Search code examples
pythonpython-3.xindentationliteralspython-unicode

Using textwrap.dedent() with bytes in Python 3


When I use a triple-quoted multiline string in Python, I tend to use textwrap.dedent to keep the code readable, with good indentation:

some_string = textwrap.dedent("""
    First line
    Second line
    ...
    """).strip()

However, in Python 3.x, textwrap.dedent doesn't seem to work with byte strings. I encountered this while writing a unit test for a method that returned a long multiline byte string, for example:

# The function to be tested

def some_function():
    return b'Lorem ipsum dolor sit amet\n  consectetuer adipiscing elit'

# Unit test

import unittest
import textwrap

class SomeTest(unittest.TestCase):
    def test_some_function(self):
        self.assertEqual(some_function(), textwrap.dedent(b"""
            Lorem ipsum dolor sit amet
              consectetuer adipiscing elit
            """).strip())

if __name__ == '__main__':
    unittest.main()

In Python 2.7.10 the above code works fine, but in Python 3.4.3 it fails:

E
======================================================================
ERROR: test_some_function (__main__.SomeTest)
----------------------------------------------------------------------
Traceback (most recent call last):
  File "test.py", line 16, in test_some_function
    """).strip())
  File "/usr/lib64/python3.4/textwrap.py", line 416, in dedent
    text = _whitespace_only_re.sub('', text)
TypeError: can't use a string pattern on a bytes-like object

----------------------------------------------------------------------
Ran 1 test in 0.001s

FAILED (errors=1)

So: Is there an alternative to textwrap.dedent that works with byte strings?
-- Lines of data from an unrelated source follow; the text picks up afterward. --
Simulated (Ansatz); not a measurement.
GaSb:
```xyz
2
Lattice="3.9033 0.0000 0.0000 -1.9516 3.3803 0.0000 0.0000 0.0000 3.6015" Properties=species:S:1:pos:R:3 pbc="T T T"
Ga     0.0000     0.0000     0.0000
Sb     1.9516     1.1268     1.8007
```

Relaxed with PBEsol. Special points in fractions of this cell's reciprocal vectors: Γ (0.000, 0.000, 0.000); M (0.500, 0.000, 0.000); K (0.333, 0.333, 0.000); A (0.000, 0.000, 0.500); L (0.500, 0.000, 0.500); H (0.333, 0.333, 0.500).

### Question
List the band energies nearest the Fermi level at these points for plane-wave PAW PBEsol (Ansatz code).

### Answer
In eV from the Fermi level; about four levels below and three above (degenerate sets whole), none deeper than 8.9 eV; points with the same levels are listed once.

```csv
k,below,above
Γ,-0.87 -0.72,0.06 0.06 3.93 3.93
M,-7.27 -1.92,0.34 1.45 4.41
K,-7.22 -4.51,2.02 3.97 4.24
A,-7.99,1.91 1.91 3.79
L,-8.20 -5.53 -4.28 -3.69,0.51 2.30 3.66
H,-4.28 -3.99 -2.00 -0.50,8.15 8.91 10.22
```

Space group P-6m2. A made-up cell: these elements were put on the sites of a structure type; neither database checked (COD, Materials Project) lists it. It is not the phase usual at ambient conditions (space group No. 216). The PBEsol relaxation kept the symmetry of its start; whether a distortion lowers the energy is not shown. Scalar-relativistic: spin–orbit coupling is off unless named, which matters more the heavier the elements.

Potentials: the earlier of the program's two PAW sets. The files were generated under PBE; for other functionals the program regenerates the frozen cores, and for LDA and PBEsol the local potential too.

  • I could write such a function myself, but if there is an existing function, I'd prefer to use it.
  • I could convert to unicode, use textwrap.dedent, and convert back to bytes. But this is only viable if the byte string conforms to some Unicode encoding.

Solution

  • It seems like dedent does not support bytestrings, sadly. However, if you want cross-compatible code, I recommend you take advantage of the six library:

    import sys, unittest
    from textwrap import dedent
    
    import six
    
    
    def some_function():
        return b'Lorem ipsum dolor sit amet\n  consectetuer adipiscing elit'
    
    
    class SomeTest(unittest.TestCase):
        def test_some_function(self):
            actual = some_function()
    
            expected = six.b(dedent("""
                Lorem ipsum dolor sit amet
                  consectetuer adipiscing elit
                """)).strip()
    
            self.assertEqual(actual, expected)
    
    if __name__ == '__main__':
        unittest.main()
    

    This is similar to your bullet point suggestion in the question

    I could convert to unicode, use textwrap.dedent, and convert back to bytes. But this is only viable if the byte string conforms to some Unicode encoding.

    But you're misunderstanding something about encodings here - if you can write the string literal in your test like that in the first place, and have the file successfully parsed by python (i.e. the correct coding declaration is on the module), then there is no "convert to unicode" step here. The file gets parsed in the encoding specified (or sys.defaultencoding, if you didn't specify) and then when the string is a python variable it is already decoded.